Then the prosecuting barrister asks the police officer in the case to visit her at home to discuss his evidence about injuries to the defendant. The defendant’s wife appears to have been invited as well. I know she is an important character in the plot, but surely a little more thought might have dealt with this issue in a more realistic way. Then she discusses with them the injuries and tells them they need to find a good reason for the assault on a prisoner. No decent lawyer would do that; she was almost telling them what to say
In the trial process, prosecuting counsel would not refer to the confession in opening the case to the jury and arguments around the issue of admissibility of a confession are made in the absence of the jury. Defence counsel did quote the correct sections of the Police and Criminal Evidence Act, but that was the only bit that was right. Surely it would have been just as dramatic to have the legal argument in the courtroom and then switch to the family outside in the waiting area worrying about what was going on.

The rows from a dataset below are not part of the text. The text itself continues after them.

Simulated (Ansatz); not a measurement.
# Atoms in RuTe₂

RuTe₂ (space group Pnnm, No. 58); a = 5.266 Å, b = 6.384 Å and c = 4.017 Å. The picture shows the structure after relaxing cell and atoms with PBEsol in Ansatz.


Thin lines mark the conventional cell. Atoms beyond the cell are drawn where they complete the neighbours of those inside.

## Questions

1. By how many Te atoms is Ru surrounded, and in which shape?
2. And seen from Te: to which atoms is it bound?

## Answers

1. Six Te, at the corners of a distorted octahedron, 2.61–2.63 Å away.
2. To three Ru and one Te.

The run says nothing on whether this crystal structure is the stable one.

My main complaint is the idea that the prosecuting barrister is the bereaved family’s lawyer. Criminal Prosecution are taken on behalf of the state, ‘Regina v Miller,’ not the victim or their relatives. The way it has been portrayed is misleading to ordinary members of the public who may be involved as witnesses or where a family member is a victim of crime. Writers of popular series have in my view a responsibility to ensure viewers are not given a totally misleading impression of the way something as important as the criminal justice system works.